The Normal School – 2013
Volume 6 Issue 2
Fall 2013
Biannual
Kenneth Nichols
One of my favorite things about The Normal School is that the editors are so willing to try something new, but they never leave the reader behind. Managing Editor Sophie Beck and her team begin a new experiment in this issue, adding recurring columns: Joe Bonomo will write about music, William Bradley will take on comics, and Phillip Lopate will submit musings about films.
One of my favorite things about The Normal School is that the editors are so willing to try something new, but they never leave the reader behind. Managing Editor Sophie Beck and her team begin a new experiment in this issue, adding recurring columns: Joe Bonomo will write about music, William Bradley will take on comics, and Phillip Lopate will submit musings about films.
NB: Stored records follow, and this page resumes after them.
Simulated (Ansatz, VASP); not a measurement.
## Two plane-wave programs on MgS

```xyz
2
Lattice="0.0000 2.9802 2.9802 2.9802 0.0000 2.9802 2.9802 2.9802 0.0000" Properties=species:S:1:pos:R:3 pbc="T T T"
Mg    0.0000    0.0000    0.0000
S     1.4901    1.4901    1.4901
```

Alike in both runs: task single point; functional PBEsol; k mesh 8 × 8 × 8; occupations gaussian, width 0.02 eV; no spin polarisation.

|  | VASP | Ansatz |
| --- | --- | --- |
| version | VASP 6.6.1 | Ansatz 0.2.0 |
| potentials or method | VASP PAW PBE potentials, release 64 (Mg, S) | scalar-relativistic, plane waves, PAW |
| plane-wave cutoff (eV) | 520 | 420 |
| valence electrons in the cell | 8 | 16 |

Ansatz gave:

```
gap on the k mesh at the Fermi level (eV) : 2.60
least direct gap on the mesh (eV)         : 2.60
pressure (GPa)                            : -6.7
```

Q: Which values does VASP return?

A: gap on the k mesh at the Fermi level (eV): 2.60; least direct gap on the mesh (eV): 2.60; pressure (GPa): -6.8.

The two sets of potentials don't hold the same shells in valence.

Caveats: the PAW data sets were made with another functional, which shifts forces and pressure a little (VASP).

Ay?e Papatya Bucak kicks off the issue in fine style with her story, “The Missing Beloved, The Gathering of Desire.” The piece centers upon an odd kind of love triangle that involves a widowed mother, a chess master known as “S.” and the Mechanical Turk, a real-life historical curiosity. (Long before the advent of the microprocessor, The Turk was presented to audiences as a machine capable of playing and beating all volunteers. The secret? The human concealed in the machine’s works.) Bucak’s story brought to mind a personal favorite: Ben Fountain’s award-winning story, “Fantasy for Eleven Fingers.” Like Fountain, Bucak is careful not to allow the history to overwhelm what is a timeless story seen through an unexpected lens. Millions of people were fooled into believing that the Mechanical Turk was real; why can’t its operator begin to believe in its sentience?
Bradley’s piece about comic books has one major flaw: it’s too short! It seems that the primary goal of his first Normal School column was to introduce himself and establish his experience with and view of the comic book landscape. Bradley begins with a heartbreaking anecdote, informing the reader about Curt Swan, one of the titular “men of yesterday.” Like so many of the work-for-hire writers and artists whose creations have made billions for Marvel and DC, Swan received a relative pittance for his drawings. Bradley was at a comic book convention in 1994, spying Swan sitting alone at a folding table and doing a crossword puzzle in blue ballpoint pen. Understandably, teenage Bradley was most familiar with more recent artists, but he still paid good-hearted but faint homage to the man who contributed a great deal to our understanding of Superman. Bradley uses the story to point out, with a somewhat heavy heart, that comic creators must move on from the Golden and Silver Ages and must capture the imaginations of the young generation.
Kristen Radtke confronts entropy and evolution in her essay, “The City of the Century: Gary, Indiana.” Although Gary is now representative of the decay of the Rust Belt, the city was once beautiful and once thrived. Radtke describes her acts of urban archaeology and is most persuasive when describing the relics she removed from a crumbling theater: pictures taken by a young man who was killed by the train he was photographing. The most impressive move Radtke makes in the essay is to communicate the deep humanity in the stories of Gary and of the young photographer.
Charlie Clark’s poetry possesses a deceptive kind of momentum. In “Devil in the Holy Land,” he seems to be carving each line out of marble, syllable by syllable. The poem’s protagonist seems to be biding his time in a place in which
The cafés have a kind
of tea that is just
the temperature and taste
of air breathed in summer
Clark imbues the poem’s placid tone with a delightful undercurrent of impending doom.
A small town has a big problem: all of the men have “disappeared into the night” without a trace. So begins Brett Beach’s intriguing “Elderberry,” a story whose structure is as notable as its conceit. Beach unspools the narrative over the course of thirty-one questions: “What did the townswomen think had happened?” “How did the townspeople continue on?” “What change came over Elderberry?” The women of Elderberry act in expected and unexpected ways. Above all, they remind us how much people need each other, regardless of the demographic groups to which they happen to belong.
With its wide range of works of varying lengths in an attractive magazine-sized format, The Normal School possesses the qualities that make it one of my go-to journals and one I often recommend to others.